Great news. I haven’t had to use a lifeboat yet.
But, disclaimer: I’m writing this on a sunny June afternoon while sitting in my study in Cape Town.
Still… got to start somewhere, right?
The Lifeboat Station Project is, in the words of The Lifeboat Station Project:
… about the lifeboat volunteers, for the lifeboat volunteers.
Photography has been in Jack Lowe’s blood since he was a young boy. Aged 8, he received a Kodak Instamatic camera from his grandmother, a turning point from which he’s never looked back.
The earliest seeds of this project were sown in Jack’s childhood, when his love for lifeboats began. Much later in life, after a career in photography, Jack found himself searching for a change in direction — something that would take him away from sitting in front of computers all day!

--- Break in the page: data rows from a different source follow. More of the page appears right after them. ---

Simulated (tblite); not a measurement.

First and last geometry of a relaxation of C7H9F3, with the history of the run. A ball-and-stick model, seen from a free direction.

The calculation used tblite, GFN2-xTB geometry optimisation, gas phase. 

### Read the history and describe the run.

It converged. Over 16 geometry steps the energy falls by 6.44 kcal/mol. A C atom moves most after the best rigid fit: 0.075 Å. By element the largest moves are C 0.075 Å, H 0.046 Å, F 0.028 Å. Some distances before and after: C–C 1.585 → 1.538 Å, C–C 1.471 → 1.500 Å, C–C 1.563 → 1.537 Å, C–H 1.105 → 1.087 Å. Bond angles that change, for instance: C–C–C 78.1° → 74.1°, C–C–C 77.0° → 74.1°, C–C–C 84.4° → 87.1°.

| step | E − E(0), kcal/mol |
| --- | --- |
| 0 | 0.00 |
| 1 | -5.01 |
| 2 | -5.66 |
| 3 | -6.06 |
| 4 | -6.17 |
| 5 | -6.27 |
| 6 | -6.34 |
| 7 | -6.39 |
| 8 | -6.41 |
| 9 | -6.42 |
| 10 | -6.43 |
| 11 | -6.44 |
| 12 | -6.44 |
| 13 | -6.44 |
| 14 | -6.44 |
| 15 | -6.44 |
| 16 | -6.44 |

He considered what he felt most passionate about and wrote these words on a piece of paper:
That scrap of paper — along with a lot of thinking, dreaming and planning — led Jack to the idea of travelling to all 238 RNLI lifeboat stations in the UK and Ireland to photograph them, in order to preserve a vital aspect of our island nation’s culture for generations to come.
And there’s a twist! Jack works as the Victorians used to, making the photographs on glass from his mobile darkroom — a decommissioned ambulance called Neena.
Neena! Get it? Brilliant.
So yes, this is photos of lifeboat stations and their crews, ‘togged through one of those olde worlde cameras and which will be eventually sold in aid of the charity.
That’s the Whitby crew (including the infamous “Whitby 2“).
And here’s Ilfracombe:
At the time of writing, Jack has visited 105 stations (but none of the 5 on the Isle of Man). He has 133 to go, and will only finish in 2021.